Joe Biden Wants More Control Over Guantanamo Bay Prisoners, Objects Congress' Restrictions

President Joe Biden on Monday voiced opposition to provisions in the Senate defense bill that restricts his authority over Guantanamo Bay in Cuba.

Biden aired the grievances in a statement after signing the crucial National Defense Authorization Act (NDAA), an annual bill that provides billions of dollars in funding for the Department of Defense.

The president praised the legislation for providing "vital benefits" for military personnel but took issue with section 1032 and 1033—measures he said bar the use of funds to transfer Guantánamo Bay detainees to the custody of other countries and into the United States unless certain criteria are reached.

"It is the longstanding position of the executive branch that these provisions unduly impair the ability of the executive branch to determine when and where to prosecute Guantánamo Bay detainees and where to send them upon release," Biden said.
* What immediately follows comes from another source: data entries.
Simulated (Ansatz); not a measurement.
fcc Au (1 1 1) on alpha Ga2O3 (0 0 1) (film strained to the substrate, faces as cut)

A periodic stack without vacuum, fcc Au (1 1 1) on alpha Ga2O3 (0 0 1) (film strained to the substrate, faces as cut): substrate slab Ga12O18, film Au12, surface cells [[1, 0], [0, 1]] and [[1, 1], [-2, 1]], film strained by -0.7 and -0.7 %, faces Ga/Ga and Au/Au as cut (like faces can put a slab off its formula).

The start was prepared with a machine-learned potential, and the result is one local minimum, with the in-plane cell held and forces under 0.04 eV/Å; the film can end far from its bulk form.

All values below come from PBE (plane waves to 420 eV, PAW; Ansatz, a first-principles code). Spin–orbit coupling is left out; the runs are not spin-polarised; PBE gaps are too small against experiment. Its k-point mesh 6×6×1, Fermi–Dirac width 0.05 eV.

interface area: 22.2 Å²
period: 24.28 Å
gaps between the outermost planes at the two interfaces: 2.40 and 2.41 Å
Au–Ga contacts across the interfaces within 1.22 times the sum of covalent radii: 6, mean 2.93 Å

The president said the limitations imposed by the provisions may make it hard to comply with court decisions or negotiate with other countries over the transfer of detainees without threatening national security.

"I urge the Congress to eliminate these restrictions as soon as possible," he added.

Less than 40 prisoners remain at Guantanamo Bay, though the camp has held nearly 800 men since it was established during George W. Bush's administration after the Sept. 1, 2001 terrorist attacks. The Associated Press reported in September that most of the men currently at the site haven't been charged with a crime.

The White House has supported shuttering Guantanamo Bay, and in July the administration transferred its first detainee out of the wartime prison. Abdul Latif Nasser, 56, was first recommended for discharge during the Obama years and was released to his home country of Morocco.

Biden Wants More Control Over Guantanamo Bay
President Joe Biden on Monday voiced opposition to provisions in the Senate defense bill that restricts his authority over Guantanamo Bay. In this photo, political activists gather in front of the Federal Building for a demonstration marking the 17th anniversary of the opening of the Guantanamo Bay military base in Cuba on January 11, 2019, in Los Angeles, California. Frederic J. Brown/AFP via Getty Images

Earlier this year, more than 20 Democratic senators urged Biden to take certain steps to close the site, stating that with "sufficient political will and swift action" the president could finish what other administrations had tried to do.

"As a symbol of lawlessness and human rights abuses, the detention facility continues to harm U.S. national security by serving as a propaganda tool for America's enemies and continues to hinder counterterrorism efforts and cooperation with allies," the lawmakers wrote.

But Republicans on Capitol Hill have generally been opposed to closing Guantanamo Bay. Just one detainee was transferred during former President Donald Trump's tenure in office.

"Congress shouldn't be restricting transfers out of Guantanamo, and President Biden is right to object to any such provisions, but they aren't what's preventing him from closing the prison," Scott Roehm, Washington director of the Center for Victims of Torture, told Newsweek in an email.

Roehm continued: "The longstanding bar on certain foreign transfers applies to only four of the world's almost 200 countries. And nothing in the NDAA prevents charting a realistic path to ending the failed military commissions. Those are the two steps essential to closing Guantanamo, but save for one transfer in July, the administration hasn't made tangible progress on either. It isn't lack of authority that's obstructing closure, it's lack of priority, and political will."

Update 12/28/21, 9:00 a.m. ET: with more information and background.